Consider a set $A$ on which $2$ metrics are defined: $d_1$ and $d_2$.
Let the two resulting metric spaces $(A, d_1)$ and $(A, d_2)$ be topologically equivalent.
Given the above, is it always the case that the topology induced on $A$ by $d_1$ is necessarily identical to the topology induced on $A$ by $d_2$?
By topological equivalence in the context of metric spaces, I have the definition that $d_1$ and $d_2$ are topologically equivalent iff ($U \subseteq A$ is "$d_1$-open" iff $U \subseteq A$ is "$d_2$-open"). $(1)$
Again, my definition of $d_1$-open is iff it is the neighborhood (under the metric $d_1$) of each of its points.

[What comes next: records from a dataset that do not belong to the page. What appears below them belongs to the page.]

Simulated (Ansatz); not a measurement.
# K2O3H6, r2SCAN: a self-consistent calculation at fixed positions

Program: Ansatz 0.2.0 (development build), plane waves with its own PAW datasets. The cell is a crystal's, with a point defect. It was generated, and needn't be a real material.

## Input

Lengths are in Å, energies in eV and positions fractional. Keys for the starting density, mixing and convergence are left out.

A neighborhood of a point $x$ is defined as a subset of $A$ which completely contains an open $\epsilon$-ball centered at $x$ for some $\epsilon \in \mathbb R_{>0}$.
The open $\epsilon$-ball of $x$ is the set:
$B_\epsilon (a) := \{x \in A: d_1 (x, a) < \epsilon\}$
… and we are finally down to the bare metal, so to speak.
Now, Bert Mendelson, in his "Introduction to Topology" (3rd ed. 1975, Dover Publications), gives this exercise in his chapter 3, section 2 "Topological Spaces" exercise 3:
"Let $(\mathbb R^n, d)$ and $(\mathbb R^n, d')$ be defined as"
$d(x,y) = \displaystyle \max_{1 \le i \le n} \{|x_i – y_i\}$ (the Chebyshev or chessboard metric)
$d'(x,y) = \left({\displaystyle \sum_{i = 1}^n (x_i – y_i)^2}\right)^{1/2}$ (the usual Euclidean metric)
Prove that the two metric spaces $(\mathbb R^n, d)$ and $(\mathbb R^n, d')$ give rise to the same topological space."
Now this can be straightforwardly addressed (probably, I haven't gone through the motions) of constructing $\tau$ and $\tau'$ corresponding to $d$ and $d'$ respectively, and demonstrating that an arbitrary open set of $\tau$ is in $\tau'$ and an arbitrary open set of $\tau'$ is in $\tau$.
But (as an exercise set in a different work, i.e. W.A. Sutherland's "Introduction to Metric and Topological Spaces") I have already proved that these two spaces are Lipschitz equivalent:
$$d' (x, y) \ge d (x, y) \ge \dfrac 1 2 d' (x, y)$$
and thence, by another result that I have a proof of that Lipschitz equivalent metrics are topologically equivalent in the sense as defined as in $(1)$ above, that they are in fact now proved to be topologically equivalent.
If I could use the result that "two metrics on the same set are topologically equivalent if they give rise to equal topologies (in the sense that the open sets of one are exactly the open sets of the other), then I can answer the question in Mendelson by merely quoting my result above (which I arrived at via that long route via Lipschitz equivalence) that $(\mathbb R^n, d)$ and $(\mathbb R^n, d')$ are proven to be topologically equivalent.
But is it actually the case that "two metrics on the same set are always topologically equivalent if and only if they give rise to equal topologies"?
I have never seen that result stated formally (although I admit I have not read all that widely), and so I am wondering whether, as it has not been so stated, whether it is actually true or not?
Best Answer
I address some of these issues in this older answer.
But in short: yes $(X,d_1)$ and $(X,d_2)$ are exactly topologically equivalent iff $d_1$ and $d_2$ induce the exact same topology on their set $X$. If the metrics are Lipschitz-equivalent (as they will always be on $\Bbb R^n$, if they come from a norm..., as your examples) then they will be topologically equivalent, but the reverse need not need hold. This is related to the so-called uniform structure on a metric space. Two metrics can be non-equivalent for Cauchy sequences and uniform continuity, but still topologically equivalent.
In topology we typically only care about the topology the metric induces. A metric has other uses, but in pure general topology we choose to ignore them.